SystemR

From: Michael Gubanov (mgubanov@cs.washington.edu)
Date: Mon May 24 2004 - 10:52:09 PDT

  • Next message: Lucas Kreger-Stickles: "Review: Acess Path Selection in a Relational DBMS"

    Paper: Access Path Selection in a Relational Database Management System,

    P. Selinger, M. Astrahan, D. Chamberlin, R. Lorie, T. Price

     

    Summary: The paper describes query optimization for single relation

    access as well as for join and nested queries evaluation used in System
    R.

     

    Main Ideas:

    - The idea to benefit from permuting join order and selecting different

    access paths for each table in SQL statement

     

    - RSS: using separate storage system for storing relations, indexes,

    maintaining locks and logs for recovery

     

    - Two ways of accessing tuples in a relation:

                - segment scan, which examines all the pages in the segment
    and returns

                only these which belong to the needed relation. Each page in
    the segment

                is touched regardless of has it needed tuples or not, but it
    is touched only once.

     

                - index scan examines only the pages which contain tuples
    from needed relation,

                but, in contrast to segment scan, pages might end up being
    touched more than once.

                If the index is clustered, than the pages are touched
    exactly once.

     

    - Detailed statistics on each table and index, stored for cost
    estimation

                - Cost estimation formula for single relation which takes
    into account

                time spent to fetch pages from disk and CPU time spent to
    return tuples.

     

                - Selectivity factors are calculated based on the statistics
    stored at the moment

                for each of the possible Boolean condition in WHERE clause

     

                - Taking into account in cost estimation tuples' order which
    is

                different for different access paths

     

    - Two access paths for joins

                - Nested loop

                - Merge join

                - N-way joins are represented as a sequence of two-way joins

     

    - The order in which relations are joined matters

                - To reduce the number of permutations to try, the
    heuristics is presented

                which is about evaluating predicates as early as possible.

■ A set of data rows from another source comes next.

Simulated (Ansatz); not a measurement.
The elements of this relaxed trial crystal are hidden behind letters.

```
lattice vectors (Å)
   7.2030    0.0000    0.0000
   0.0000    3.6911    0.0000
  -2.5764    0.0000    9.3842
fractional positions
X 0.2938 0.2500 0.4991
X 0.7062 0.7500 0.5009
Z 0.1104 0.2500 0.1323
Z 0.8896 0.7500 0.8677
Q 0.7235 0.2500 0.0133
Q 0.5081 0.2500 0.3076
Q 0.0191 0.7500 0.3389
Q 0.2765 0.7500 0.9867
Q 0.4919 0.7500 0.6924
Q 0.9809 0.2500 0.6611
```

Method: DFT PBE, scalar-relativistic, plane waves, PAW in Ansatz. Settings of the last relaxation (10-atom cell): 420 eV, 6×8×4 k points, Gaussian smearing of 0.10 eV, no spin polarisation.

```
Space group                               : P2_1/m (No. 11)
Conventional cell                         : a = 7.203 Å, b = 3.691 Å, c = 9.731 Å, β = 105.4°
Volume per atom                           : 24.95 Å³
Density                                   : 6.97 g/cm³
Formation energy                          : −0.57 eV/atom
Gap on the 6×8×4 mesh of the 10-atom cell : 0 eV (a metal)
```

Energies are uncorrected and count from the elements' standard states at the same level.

                After applying the heuristics, the tree of of possible
    solutions is constructed

                to find the cheapest one easily.

     

    - Cost formulas for nested loop and merge joins are the same, but the
    difference

    is that merge join benefits if the inner relation is sorted. This
    significantly

    reduces the cost.

     

    - Evaluation of nested subquery only once if it is not a correlated
    subquery.

    Correlated subquery could be evaluated conditionally if the referenced
    relation

    is ordered on the referenced attribute. This allows the test of whether
    the

    current referenced value is the same as the one in the previous
    candidate tuple.

    This could reduce the total number of correlated query re-evaluation if
    the previous

    result can be reused.

     

    Relevance:

    This is very interesting and amazingly easy to read paper, despite the
    fact

    it covers many query optimization ideas which are widely used today in
    any of

    contemporary relational engines.


  • Next message: Lucas Kreger-Stickles: "Review: Acess Path Selection in a Relational DBMS"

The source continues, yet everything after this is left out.